Cashless Europe? Sadly not in my working life…

Next month I will be 36 years old – so 15 years of working done and probably another 25-30 to go, meaning that I’m about a third of the way through my career. Having worked in cards and payments for the bulk of that, I have to admit, I’d love to see the day where cash is consigned to museums and the albums of numismatists. However, no matter how worthwhile or innovative alternative payment solutions are, the reality remains that ‘cashless’ Europe is contrary to the interest of large sections of society and will likely continue to be so for the foreseeable future.

Clearly the first societal grouping are those living in the ‘black economy’, using purely cash on an anonymous basis to circumnavigate taxes and anti-money laundering measures, or just to retain the notion of privacy. With an approximated 85% of cash used for unexplained reasons (i.e. for non-tax raising transactions), and therefore circulating exclusively within the unregulated space, the ability to move 25,000 euro in a cigarette packet is part of the fundamental economics of the black economy. And while this represents a considerable cost to society, around 300 EUR per family if you believe the EU’s own figures, it is also a benefit of a kind due to the principle of seigniorage, in which the value of cash in circulation is essentially an interest free loan to the issuer (usually the National Bank on behalf of the Government).

Cash remains important to consumers as it is has a tangibility and is still perceived as tokenised gold (the bank promises on demand to pay the sum of…) despite the fact that the Gold standard was abolished a long time ago. Proof, if any were needed, that perception is often stronger than reality. Looking at the ECB euro note cash issuance figures demonstrates this perception – on the day of the collapse of Lehman Bros. there was a HUGE upsurge in notes in circulation as a large number of Europeans converted their savings to cash. Cash which, of course, was still backed by exactly the same institutions that they’d removed it from – but that perception of the security of paper versus electronic drove a considerable change.
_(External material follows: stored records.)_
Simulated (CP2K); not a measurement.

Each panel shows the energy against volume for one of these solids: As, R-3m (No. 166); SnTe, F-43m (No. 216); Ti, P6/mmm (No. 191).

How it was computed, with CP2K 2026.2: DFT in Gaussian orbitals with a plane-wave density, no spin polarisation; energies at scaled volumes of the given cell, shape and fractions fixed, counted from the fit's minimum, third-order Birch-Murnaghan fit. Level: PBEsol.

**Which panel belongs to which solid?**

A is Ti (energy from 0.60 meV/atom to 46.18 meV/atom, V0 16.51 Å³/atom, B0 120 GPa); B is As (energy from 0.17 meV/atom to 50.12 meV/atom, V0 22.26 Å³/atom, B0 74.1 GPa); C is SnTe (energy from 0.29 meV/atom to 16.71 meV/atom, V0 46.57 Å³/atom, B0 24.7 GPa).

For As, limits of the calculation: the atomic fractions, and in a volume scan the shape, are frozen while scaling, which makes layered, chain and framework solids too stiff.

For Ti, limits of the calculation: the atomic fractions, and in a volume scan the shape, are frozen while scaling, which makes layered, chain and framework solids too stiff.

The absolute convenience of cash is also a winner for consumers when compared to the ‘selfishness’ of electronic payment methods. Cash can be saved, split, passed on, shared, put in the mail (although not recommended), piled together to be used in a restaurant to pay a part of a whole bill, or simply combined to create a kitty for a group night out  – all of which electronic still can’t manage. Cash has woven its way into our daily lives for over 3000 years.

And finally, cash has just been built into the future of a European payments landscape by the recommendations of the Euro Legal Tender Expert Group (ELTEG), recently adopted by the European Commission (see here) which enshrine the legal acceptance and non-surcharging of cash within the eurozone. Cash will remain part of the payment mix going forwards.

What is clear, however, is that the number of cash transactions that are recorded by national banks is falling – by about 1% per year – and that many EU countries have recorded greater levels of debit card transactions than cash at retailers. This is positive and should be comforting to cash alternatives – but shows that the big money still rests in finding solutions that remain anonymous, transferable and above all, tangible in times of crisis. Today, cash is the only method of payment that can do this.